Ian York uses PITCHf/x and his unique charts to determine if John Hirschbeck called an even game behind the plate in Game Three of the World Series.
Cleveland won Game Three of the 2016 World Series 1-0 over Chicago, but home plate umpire John Hirschbeck didn’t do the visiting team any favors along the way. Using PITCHf/x to examine the locations of the pitches that Hirschbeck called balls and strikes – and overlaying them on the strike zone that umpires called this season (as described in more detail here and here) – reveals what the umpire’s calls looked like against Cleveland batters:
Nothing stands out in those graphics. Hirschbeck’s strike zone to left-handed batters is on the small side – which is good for batters, of course – with almost all the pitches that touch the outside edge of the lefty strike zone being called balls. [Note: That line is the region where pitches have a 50/50 chance of being called a ball or a strike, so having all four pitches there called balls suggests a small zone.] One pitch to a left-handed batter, well outside and below the zone, was called a strike. There was a mirror image strike called on a right-handed batter that should have been a ball, but one or two outliers per game is to be expected. Otherwise Cleveland batters/Cubs pitchers had a strike zone that was close to the typical zone called all season.

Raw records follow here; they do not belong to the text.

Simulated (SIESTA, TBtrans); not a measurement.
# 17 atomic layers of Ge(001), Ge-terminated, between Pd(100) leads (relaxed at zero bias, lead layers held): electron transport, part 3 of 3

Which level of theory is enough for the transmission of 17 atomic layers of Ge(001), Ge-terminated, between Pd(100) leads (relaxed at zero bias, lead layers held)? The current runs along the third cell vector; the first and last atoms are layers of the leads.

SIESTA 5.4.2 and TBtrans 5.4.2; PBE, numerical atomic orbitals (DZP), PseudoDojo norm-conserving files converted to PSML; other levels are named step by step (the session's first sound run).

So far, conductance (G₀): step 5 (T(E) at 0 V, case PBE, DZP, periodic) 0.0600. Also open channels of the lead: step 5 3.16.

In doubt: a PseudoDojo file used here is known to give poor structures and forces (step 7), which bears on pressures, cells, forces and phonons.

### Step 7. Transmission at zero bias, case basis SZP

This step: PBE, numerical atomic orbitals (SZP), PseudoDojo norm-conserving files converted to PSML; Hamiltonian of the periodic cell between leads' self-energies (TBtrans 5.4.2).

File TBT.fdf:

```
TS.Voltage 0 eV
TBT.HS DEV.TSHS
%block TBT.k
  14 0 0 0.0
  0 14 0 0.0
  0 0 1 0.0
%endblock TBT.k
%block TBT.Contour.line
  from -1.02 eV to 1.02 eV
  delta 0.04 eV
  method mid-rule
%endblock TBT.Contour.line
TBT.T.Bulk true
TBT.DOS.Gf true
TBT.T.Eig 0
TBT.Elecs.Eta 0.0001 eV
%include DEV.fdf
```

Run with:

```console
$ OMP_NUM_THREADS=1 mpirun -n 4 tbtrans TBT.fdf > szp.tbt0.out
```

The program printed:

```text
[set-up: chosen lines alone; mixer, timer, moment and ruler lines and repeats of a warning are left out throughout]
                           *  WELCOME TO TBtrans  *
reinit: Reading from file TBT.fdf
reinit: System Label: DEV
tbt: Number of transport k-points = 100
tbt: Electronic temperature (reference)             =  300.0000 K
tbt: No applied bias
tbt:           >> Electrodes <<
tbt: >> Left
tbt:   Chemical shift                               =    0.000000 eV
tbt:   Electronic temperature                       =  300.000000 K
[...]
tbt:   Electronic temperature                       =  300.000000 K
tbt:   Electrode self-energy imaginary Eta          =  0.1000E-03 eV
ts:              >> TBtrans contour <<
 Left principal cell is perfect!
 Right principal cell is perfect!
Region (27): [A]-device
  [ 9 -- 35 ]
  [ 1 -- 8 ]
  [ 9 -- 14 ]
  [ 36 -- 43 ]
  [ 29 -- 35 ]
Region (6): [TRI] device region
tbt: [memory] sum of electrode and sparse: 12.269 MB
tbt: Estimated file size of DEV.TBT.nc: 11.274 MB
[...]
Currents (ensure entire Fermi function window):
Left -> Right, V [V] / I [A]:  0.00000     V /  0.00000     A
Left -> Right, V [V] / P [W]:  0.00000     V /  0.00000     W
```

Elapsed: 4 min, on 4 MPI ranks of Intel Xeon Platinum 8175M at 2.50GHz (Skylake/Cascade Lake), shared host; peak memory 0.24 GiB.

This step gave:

However, the same cannot be said for Cubs batters/Cleveland pitchers:
There are no extra called strikes in these zones, and five, or perhaps six, pitches that should have been strikes were mistakenly called balls. Only nine called pitches to right-handed Cubs batters were in the strike zone – and Hirschbeck called three of those pitches balls.
The most egregious missed call – to Kris Bryant in the sixth inning – was several inches inside the outside edge of the strike zone, yet was still called a ball. [Note: Bryant also received a gift called ball in the fourth inning.] Bryant was facing Andrew Miller in the sixth inning – perhaps Hirschbeck felt that the matchup was unfair and was handicapping Miller. And he may have been right, since the Indians relief ace struck out Bryant on six pitches.
Here is an animation of that at-bat; notice the location of the first pitch, called a ball:
At the end of the day, Miller struck out Bryant and Cleveland won. But the strike zone, as called by Hirschbeck, was not consistent for both clubs.